Ladyhawke

She’s got the tunes, but not the confidence. Yet...Komedia, Brighton (September 30)

Ladyhawke is away. Like any superheroic alter ego, there’s always a high comedy moment mid-way through the second series when the Batsuit gets accidentally locked in a cupboard, and our hero has to fight with mere conventional powers. Tonight is that night. “Oh… I always feel silly coming off when I know it’s not actually my last song,” Pip Brown whispers as she returns to encore, in a voice not much louder than a dormouse requesting the collection plate in church. She’s a pretty apologetic presence. If she got her own way, you sense, we’d all be made to turn around so she could avoid eye contact. A roomful of punters facing the wrong way – that’s not really rock’n’ roll… is it?

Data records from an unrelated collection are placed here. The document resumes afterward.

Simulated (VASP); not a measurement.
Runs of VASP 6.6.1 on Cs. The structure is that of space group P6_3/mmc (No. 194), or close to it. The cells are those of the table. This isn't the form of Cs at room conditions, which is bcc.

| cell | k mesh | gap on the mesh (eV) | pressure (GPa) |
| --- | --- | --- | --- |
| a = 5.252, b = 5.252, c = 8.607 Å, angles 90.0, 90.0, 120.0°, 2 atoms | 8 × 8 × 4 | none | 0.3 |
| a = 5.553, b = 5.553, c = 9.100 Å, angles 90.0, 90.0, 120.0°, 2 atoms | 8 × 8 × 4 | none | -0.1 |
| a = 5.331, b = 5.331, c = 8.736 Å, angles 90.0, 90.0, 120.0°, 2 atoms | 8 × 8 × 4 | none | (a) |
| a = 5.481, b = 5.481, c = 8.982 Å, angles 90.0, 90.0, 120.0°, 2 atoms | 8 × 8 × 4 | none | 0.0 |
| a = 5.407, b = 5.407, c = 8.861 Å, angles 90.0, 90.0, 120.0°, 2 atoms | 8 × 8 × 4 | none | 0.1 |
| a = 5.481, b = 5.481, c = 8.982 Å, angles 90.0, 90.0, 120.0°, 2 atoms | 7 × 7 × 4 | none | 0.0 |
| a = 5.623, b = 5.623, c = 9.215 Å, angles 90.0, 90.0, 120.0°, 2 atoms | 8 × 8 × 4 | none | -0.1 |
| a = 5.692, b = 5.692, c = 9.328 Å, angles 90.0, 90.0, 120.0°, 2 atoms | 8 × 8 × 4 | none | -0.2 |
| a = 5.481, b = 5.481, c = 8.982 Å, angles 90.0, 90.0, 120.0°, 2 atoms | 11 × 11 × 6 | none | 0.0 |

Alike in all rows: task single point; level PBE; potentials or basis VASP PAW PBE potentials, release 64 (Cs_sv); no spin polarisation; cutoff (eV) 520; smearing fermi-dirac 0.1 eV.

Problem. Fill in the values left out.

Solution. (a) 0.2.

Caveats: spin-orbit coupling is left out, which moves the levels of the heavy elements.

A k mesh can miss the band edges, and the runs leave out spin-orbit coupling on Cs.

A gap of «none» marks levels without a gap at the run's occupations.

And yet, and yet, and yet… she’s also remarkably easy to love. Truest beauty is unaware of its own value, and Pip has that quality in spades. A studio tinkerer and tune-obsessive, she’s the girl who fell to Earth; devotedly, myopically all about the music. “No, I don’t read any of the album reviews,” she shrugs pre-show. “They make me too nervous – though people have told me they were good.” For once, it’s an easy statement to believe. And yet, and yet… The image that’s burned into our retinas by her exit isn’t even Ladyhawke. It’s her more charismatic guitarist. The frontwoman blurs to background – a set of details half-remembered – plain black shirt, haywain fringe, a set of pearly outsize teeth, clinging to a mic stand like she’s clasping a glass of wine at an awkward dinner party.

Doubly frustrating when you consider she’s this season’s MGMT – possessor of an album that makes good on the tunes to an extent the armchair pundits try and tell us the record industry doesn’t ‘do’ anymore: a start-to-finish excellent buffet of pop hooks a dead milkman could whistle in his eternal sleep. ‘Professional Suicide’ is Numanoid synth-cubism at its finest. ‘Dusk Till Dawn’ is just really, really, really great. Taken in their live form, the likes of ‘Magic’ and ‘Manipulating Woman’ are so guitar-laden they feel like bejewelled grunge – a diamanté flannel shirt. But it’s still only during the penultimate ‘Paris Is Burning’ that everyone starts jumping. To own that many hooks and not reel your audience in feels like travesty. In common with the MGMT boys, she’s destined to frustrate those who go looking for an instant syringe of gigging adrenaline to the heart. In a similar way to their much-improved festival showings, she may still need to grow into her new skin. And when she does, she will undoubtedly smash our repenting brains to smithereens.